Basket.

Angry little men, going about their angry little lives.
The honour is mine.

Thursday, March 08, 2007

 
Disclaimer: If you are intending to catch the film/read the book, and are deathly afraid of spoilers, do not read past the first paragraph below.

Well, caught 300 at last yesterday - with Justin, Sean, Roger, Elgin and Zihao. Yes, six guys. Well, if there ever was a guy movie it would be this bloody, testosterone-soaked epic. That was exactly what I expected from it, and that was exactly what I got.

The most faithful movie adaptation of a book I have seen thus far, 300 the movie differs from 300 the graphic novel in only two major aspects: Queen Gorgo (Leonidas' wife) gets a far larger role and a main Spartan villain (the councilman, Theron) is added. Director Zack Snyder (who will helm the upcoming Watchmen) manages, impressively, to turn a graphic novel that takes barely half an hour to read into a gory two-hour epic, striking a delicate balance between that and remaining faithful to the source material.

Indeed, several major scenes are soft, gorgeous tributes to Frank Miller's original panels. I won't say which ones, not here, but they'll be immediately obvious if you have the book. Some scenes, moreover, are improved versions of what appears in the novel; given voice, gravity and dynamism by the magic of film.

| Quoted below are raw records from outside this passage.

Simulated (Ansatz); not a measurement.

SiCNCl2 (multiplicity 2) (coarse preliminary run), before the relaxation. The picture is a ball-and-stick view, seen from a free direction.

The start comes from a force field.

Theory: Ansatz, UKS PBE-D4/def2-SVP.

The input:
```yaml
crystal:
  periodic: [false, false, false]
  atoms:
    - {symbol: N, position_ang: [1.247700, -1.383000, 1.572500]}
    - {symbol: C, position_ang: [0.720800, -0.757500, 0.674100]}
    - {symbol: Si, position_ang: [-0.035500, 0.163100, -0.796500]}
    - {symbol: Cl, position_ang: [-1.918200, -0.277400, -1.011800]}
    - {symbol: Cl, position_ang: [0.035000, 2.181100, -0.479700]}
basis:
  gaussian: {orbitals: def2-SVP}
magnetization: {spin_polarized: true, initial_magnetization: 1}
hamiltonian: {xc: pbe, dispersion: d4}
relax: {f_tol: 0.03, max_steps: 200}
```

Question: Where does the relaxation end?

The entire film is full of soft lighting and textures, with morning sunshine being a recurring motif. Sunbeams on wheat might well be a device borrowed from Gladiator, but 300 has a lot more to offer than just that. The wall of Persian dead is itself a breathtaking marvel, and the easily-overlooked background scenery a testament to the present power of computer graphic imagery. Costumes are lush and exotic (although the Spartans, unrealistically but faithful to the novel, quite literally virtually lack them), and although the journey through Xerxes' harem can be construed as gratuitous, it is a visual feast and offers up a contrast between Persian decadence and Spartan frugality (the word "spartan", is, of course, even today used to describe frugal and simple living conditions).

But enough of the technical stuff. On to plot, and my opinion is that the director has managed to improve on the novel. His best decision was to greatly expand the role of Queen Gorgo, who gets three lines (albeit one of them being the famous "Spartan! Come back with your shield or on it.") in the graphic novel. In the movie she gets to give a speech to the Spartan council, and a fine speech it is. She also offers a break from all the relentless blood-soaked glory of the battlefield; a break that we do not get in the graphic novel. To cap it off in a most visceral manner, she is pretty good-looking to boot, and even gets a moment of blood-soaked glory for herself. Not going to spoilt that, so watch the movie.

The director's other main decision, adding the Spartan villain Theron, is also a well-advised one. It gives the film some balance, adding a little grey to the monochromatic, Persians-are-all-bad-guys and Spartans-all-good-guys (except the ephors) spiel of the graphic novel. Frank Miller, has, of course, never been known to go for grey areas in his work. He always has clearly defined good guys and bad guys (Batman: Year One being a prime example), with the possible exception of Batman: The Dark Knight Returns, which portrays a melancholic, morally ambiguous Cold War world. Yet the situation still ends up being a tad trite, what with the classic noble-king-hampered-by-treacherous-ministers scenario playing out. Still an improvement over the slightly too simplistic graphic novel, however.

Other than these modifications, the rest of the film plays out much like the graphic novel does, with major occurences such as Ephialtes meeting with and rejection by Leonidas, his subsequent betrayal, Xerxes' meeting with Leonidas and the dramatic last stand of the Spartans all intact and played out in scenes very similar to the corresponding panels within the novel. Both works end the same way, with Dilios the storyteller ending his tale and then charging into battle against the Persian army at Plataea.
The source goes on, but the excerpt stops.